Hiking Camel’s Hump

Camel’s Hump is one of the most beloved hikes in Vermont. It’s summit, the outline of which looks similar to a camel’s hump or a couching lion, as my grandmother used to say, is an iconic Vermont view. We hike it a couple of times every year and are in awe of the scenery each time.


At 4,083′ it is the third highest peak in Vermont after Mount Mansfield and Killington Peak. The natural timberline leaves the summit open, affording panoramic views of Lake Champlain, Mount Washington, Mount Marcy, and stunning Vermont countryside on clear days.


On a blissfully warm February day, Alex and I set out to revel in the glories of spring by hiking Camel’s Hump. A cool breeze was blowing, the sun was shining, and our spirits were soaring. The trail was well packed by other hikers who were equally infatuated with the gloriously warm weather. The week before, we had been trapped inside suffocating from cabin fever as a blizzard raged outside. We set out on Burrows Trail, eager to reach the summit before the predicted thunderstorm set in.
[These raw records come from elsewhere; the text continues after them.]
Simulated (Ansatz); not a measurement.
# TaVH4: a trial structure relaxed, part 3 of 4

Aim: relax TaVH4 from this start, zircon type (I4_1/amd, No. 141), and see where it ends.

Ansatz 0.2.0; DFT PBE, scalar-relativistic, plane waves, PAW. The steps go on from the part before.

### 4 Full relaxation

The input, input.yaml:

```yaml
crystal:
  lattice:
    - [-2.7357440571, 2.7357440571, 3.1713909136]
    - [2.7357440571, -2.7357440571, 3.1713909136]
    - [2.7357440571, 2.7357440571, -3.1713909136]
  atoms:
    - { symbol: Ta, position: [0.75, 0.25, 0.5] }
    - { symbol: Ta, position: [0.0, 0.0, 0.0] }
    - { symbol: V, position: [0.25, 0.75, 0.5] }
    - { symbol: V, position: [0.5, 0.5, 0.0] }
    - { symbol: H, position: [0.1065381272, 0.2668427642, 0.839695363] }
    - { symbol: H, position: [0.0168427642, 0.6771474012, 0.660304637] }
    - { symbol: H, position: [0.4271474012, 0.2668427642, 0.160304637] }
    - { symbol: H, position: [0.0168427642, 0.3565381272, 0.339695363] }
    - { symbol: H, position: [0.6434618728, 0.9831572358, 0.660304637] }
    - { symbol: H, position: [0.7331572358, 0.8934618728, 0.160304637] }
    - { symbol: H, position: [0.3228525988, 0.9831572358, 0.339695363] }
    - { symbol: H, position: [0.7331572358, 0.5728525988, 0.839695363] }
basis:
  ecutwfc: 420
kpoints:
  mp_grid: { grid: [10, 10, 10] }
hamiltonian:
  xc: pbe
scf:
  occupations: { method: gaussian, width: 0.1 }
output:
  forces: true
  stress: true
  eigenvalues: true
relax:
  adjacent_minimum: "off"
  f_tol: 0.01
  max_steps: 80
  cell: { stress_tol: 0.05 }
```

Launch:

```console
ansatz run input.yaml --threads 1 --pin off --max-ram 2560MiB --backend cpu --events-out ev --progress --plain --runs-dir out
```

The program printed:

The warm weather caused the previous week’s heavy snowfall to melt. Small streams created by runoff rushed along the forest floor, creating a beautiful musical sound. It also caused the snow packed on the trail to erode, creating rather unenjoyable hiking conditions. We continually fell through the packed snow into large puddles, which made progress slow and rough.

A mini river rushing under the trail

About halfway up, we encountered a breathtaking waterfall rushing down the side of a cliff. The refreshing mist cooled us as we sat beneath, enjoying our granola and carrots.


As the day progressed, the clouds darkened, encouraging us to increase our speed to beat the looming thunderstorm. By the time we reached the summit, the weather had cooled drastically and rain was spitting from the sky. A cold wind pelted the rain onto us. Dark clouds masked the typically stunning views.


After a quick break we descended the mountain, eager for pizza and Ben & Jerry’s!

Best Time to Hike: While it is a wonderful hike year round, resplendent autumn foliage and crisp weather makes fall our favorite time to hike Camel’s Hump. Afterwards, stop by some of Stowe’s finest tourist attractions for hot cider and fresh doughnuts at Cold Hollow Cider Mill, or enjoy a scenic drive down Route 100. Camel’s Hump is an excellent winter hike as its popularity means that the trails are typically well packed, making for easier hiking. Always properly prepare for winter hikes with warm clothing, proper equipment, and plenty of food and drinks. In the summertime, be mindful of the heat and remain well hydrated. In June, especially, the black flies are out so pack bug spray! During Vermont’s infamous mud season, hikers should be mindful of trail erosion and avoid this hike. For information on which trails remain passable during the spring visit the Vermont State Parks’ Blog.

Trails: There are a variety of trails on Camel’s Hump which offer varying levels of difficulty. The Vermont State Parks provides a helpful trail guide. Monroe Trail is located on the Duxbury side of the mountain and offers moderately difficult hike through a predominantly birch and maple forest and is our favorite way up the mountain. The Dean Trail forks off of the Monroe Trail and is a more challenging hike which leads past an old beaver pond. We typically take the Burrows Trail which is located on the Huntington side of the mountain. This is a meandering trail which leads through hardwood and pine forests. These trails end at Hut Clearing and join with the Long Trail to reach the summit. From Hut Clearing, hikers can detour on the Alpine Trail to see the wreckage of a B-24 Liberator bomber. Camel’s Hump View Trail, located on the Duxbury side,  is just .8 miles long and is described as universally accessible. For hikers who are looking for an enjoyable stroll along a wide path with lovely views of Camel’s Hump, this is the right option!


As always, hike responsibly and follow the leave no trace principles:

  • Plan ahead and prepare.
  • Travel and camp on durable surfaces.
  • Dispose of waste properly.
  • Leave what you find.
  • Minimize campfire impacts (be careful with fire).
  • Respect wildlife.
  • Be considerate of other visitors.

By being mindful of our impact on the environment, we are able to help preserve the incredible natural beauty of New England.

2 thoughts on “Hiking Camel’s Hump

  1. AnneClaire Silloway

    I love Camel’s Hump. Our mother and her brother, Henry, hiked there with there 4-H group with Grandfather Alfred. This would have been when our mother was about 12, perhaps 1929. I recently was bequeathed a box of old photographs and in a large frame, labeled Camels Hump, is an interesting view of how its’ foliage looked at that time. It has an original signature of the photographer “Richardson”, and though taken from afar, is still worth seeing and contemplating, perhaps it is Camels Hump around 1910.